Donald Fagen – I.G.Y.
The Nightfly had one of the coolest album covers in rock history: a monochrome shot of Fagen as graveyard shift DJ, smoking a Chesterfield (Warning: smoking is not cool, kids. Only when Fagen does, it is). When the Steely Dan man’s solo album came out, I had to hunt it down; I don’t know if it sold out or whether the record shops were unprepared for the demand it elicited.

Dexys Midnight Runners – Respect (live)
Yeah, a cover of the Otis Redding song (covered as well by Aretha something). This is a bonus track on the special edition of Too-Rye-Ay, one of the finest albums of the ’80s (check out Until I Believe In My Soul). I love the idea of the celtic soul sound infusing the soul classic; it’s the sound The Commitments should have adopted, not the karaoke gig the producers opted for.

Yazoo – Bad Connection
Upstairs At Eric’s came out of nowhere. They were an odd combination: synth boffin Vince Clark and would-be soul diva Alison Moyet. It worked brilliantly, with Moyet investing a warmth in Clark’s cold electronic sound. An album later they were done. Clark reappeared a couple of years later with Erasure, Moyet had a couple of successful solo albums before fading from view. This is the loveliest track on Upstairs At Eric’s.

Toto – Rosanna
Stop sniggering at the back. This is Toto in their pomp, Coke Rock at its best. Written about Rosanna Arquette, you know (as you did). These days retro-minded DJs and VJs will dig out “Africa”, which is a decent pop song. “Rosanna” is miles better: the jazzy keyboard, the coke-fuelled guitar solos, the fantastic horns, and a killer chorus. Toto were never good enough to produce a credible Best Of album, but this (as well as “Hold The Line” and “Georgy Porgy”) would make owning a copy worth the slight embarrassment one inevitably would suffer when pals rifle through one’s CD collection.

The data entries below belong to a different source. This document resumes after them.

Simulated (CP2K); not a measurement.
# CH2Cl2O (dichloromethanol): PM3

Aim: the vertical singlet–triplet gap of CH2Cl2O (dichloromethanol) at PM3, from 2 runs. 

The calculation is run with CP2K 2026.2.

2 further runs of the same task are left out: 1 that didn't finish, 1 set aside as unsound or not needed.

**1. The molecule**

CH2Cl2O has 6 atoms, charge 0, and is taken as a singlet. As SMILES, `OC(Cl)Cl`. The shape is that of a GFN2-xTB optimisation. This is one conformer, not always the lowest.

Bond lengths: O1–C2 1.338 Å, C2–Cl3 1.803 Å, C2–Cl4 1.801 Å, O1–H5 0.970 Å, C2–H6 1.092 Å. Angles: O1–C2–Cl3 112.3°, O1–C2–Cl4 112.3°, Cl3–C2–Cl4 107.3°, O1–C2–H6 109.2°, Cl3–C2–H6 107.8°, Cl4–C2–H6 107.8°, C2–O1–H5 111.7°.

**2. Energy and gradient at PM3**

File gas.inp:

Crocodile Harris – Give Me The Good News
A South African classic, but a bigger hit in France (where it shifted 650,000 copies) than at home. The Croc didn’t get another hit, but this one will lasts. On constant rotation on Johannesburg’s Radio 5 at the time, the lyrics were interpreted as a veiled criticism of apartheid. Amandla!

  1. Anonymous
    June 25th, 2007 at 21:19 | #1

    I’m sorry, Toto still suck! Dexy’s doing Respect more than exonerates you though!! Thanks for another great posting.

  2. Anonymous
    October 31st, 2014 at 22:51 | #2

    You can find a lot of the nepotistic valley kids still in the studio producing & writing for some poor
    long gone race horses that once held a day old title in the Bill Board charts by passing swagerballs (some imaginary race horse) on the stretch & wining by a horsey puck on the line (hense “hold the line” I paid for it dude) these guys (valley Neps) will fight to the death to hold on to their glory days of corporate 80s rock hits that were taylor made to satisfy some asshole A&R creep or some coked out 80s lawyer that deluded themselves into thinking they were anything more then a fucking nutcake with no talent making musical decisions. That’s the kind of vibe I get listening to that stuff (i’m not the only one) I can imagine you’ll find more than one of these poor souls drunk on the beach playing air guitar popping off about how much money they made (at the expense of sucking A&R dick night & day) gathering a crowd (like Betty Davis in “whatever happened to sweet baby Jane”) I’m sorry but when I hear these songs (corporate rock it just makes me want to blow chunks because the real cats & kittens (Hendrix etc) didn’t let those plastic west coast A holes tell them how to create music.